By doing that we may see migration as a world problem, one that has existed for millennia, the solution and accommodation to which has to be solved on a global, yet local level, much the same as the perils faced by our environment — which must include humans in that misleading word ‘nature’. As long as we see outsiders as others we are doomed.

Not long after I was nine I got to see Roy Harper play for free (it WAS free, it said so in the Melody Maker) in Hyde Park. The rest of my sixty years has been spent with Harper at my side. He’s a good deal older than me but he managed a second leg of his farewell tour this year. Though I had tickets for his Birmingham Symphony Hall concert — the usual rowdy celebration of all things Roy — I somehow managed to see him in a tiny pub in Clonakilty beforehand. Something I won’t ever forget.

As I get older I find music suits pubs better than almost any other venue. Where I am we are surrounded by fantastic thriving pubs, so many of these pubs host sessions in them, ‘big’ names drop by to play, and if this local intimate setting is our substitute for some vacuous arena on an industrial estate then I know where I’d rather be.

To get into these pubs requires no ‘dynamic pricing’ ticket, no internet scramble, no bag search, no queue at an overpriced ‘merch’ table, no jostling for beers at London prices, no pillock next to me on his phone checking his share prices, and no missing the last train home complete with bus replacement service.

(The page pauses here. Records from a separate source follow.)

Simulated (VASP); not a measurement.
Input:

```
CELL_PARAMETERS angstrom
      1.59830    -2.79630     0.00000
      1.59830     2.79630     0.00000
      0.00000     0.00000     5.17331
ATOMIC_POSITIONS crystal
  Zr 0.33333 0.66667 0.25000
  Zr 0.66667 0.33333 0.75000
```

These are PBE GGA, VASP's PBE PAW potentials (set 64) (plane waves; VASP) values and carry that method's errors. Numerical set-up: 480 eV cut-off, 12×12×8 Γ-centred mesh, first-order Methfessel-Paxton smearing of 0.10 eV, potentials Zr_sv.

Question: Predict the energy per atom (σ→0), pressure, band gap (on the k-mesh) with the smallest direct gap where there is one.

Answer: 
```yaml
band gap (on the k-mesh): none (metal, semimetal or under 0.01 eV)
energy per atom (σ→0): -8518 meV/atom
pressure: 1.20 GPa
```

Somehow the year’s fog grew denser. A welcoming embrace with the ever-thrilling recent Burial release of Comafields / Imaginary Festival. At three minutes shorter than Nick Drake’s 28-minute epic Pink Moon, Bevan the Burial makes music with the listener uppermost in mind. This is true folk music, the sound of south London in collaged shrapnel and indistinction once again served up as an enigmatic soup.

When desperation sets in and we crave clarity, sometimes the opposite reassures us that the solution is up to us alone.  2026 will mean look-to-your-neighbour — keep it local on a global setting.